Hi,
when reading[1] I wondered, how does the Cancel-Lock mechanism work when
the cancel is received before the article to be canceled? Wouldnt the >processing of cancels have to be delayed until the article has been >transferred and seen, defeating the purpose of the delayed feed?
[1] https://www.eyrie.org/~eagle/software/inn/docs/delayer.html
when reading[1] I wondered, how does the Cancel-Lock mechanism work when
the cancel is received before the article to be canceled?
defeating the purpose of the delayed feed?
I don't see how there's anything to cancel if the article hasn't yet
been fed. In that case, isn't there some mechanism to run it against the article before feeding? This is one instance in which cancels would
actually accomplish something useful as no user would have yet read the article.

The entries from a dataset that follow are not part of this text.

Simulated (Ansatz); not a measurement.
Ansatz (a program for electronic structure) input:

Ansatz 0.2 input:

Thus spake "Adam H. Kerman" <ahk@chinet.com>
I don't see how there's anything to cancel if the article hasn't yet
been fed. In that case, isn't there some mechanism to run it against the
article before feeding? This is one instance in which cancels would
actually accomplish something useful as no user would have yet read the
article.
That's not the problem:
grephistory '<test-6666@killefitz.org>'
grephistory: not found
[news@feeder ~]$ ctlinnd cancel '<test-6666@killefitz.org>'
Ok
[news@feeder ~]$ grephistory '<test-6666@killefitz.org>'
/dev/null
When the article with this M-ID arrives on the server,
it will be rejected as a duplicate.
The problem is that you have a key but no lock to open.
so to speak. The lock is contained in the article that is
meant to be cancelled.
So should one just not use delayed
feeds when one cares about Cancel-Locks? I mean, its not impossible that
the cancel arrives before the article.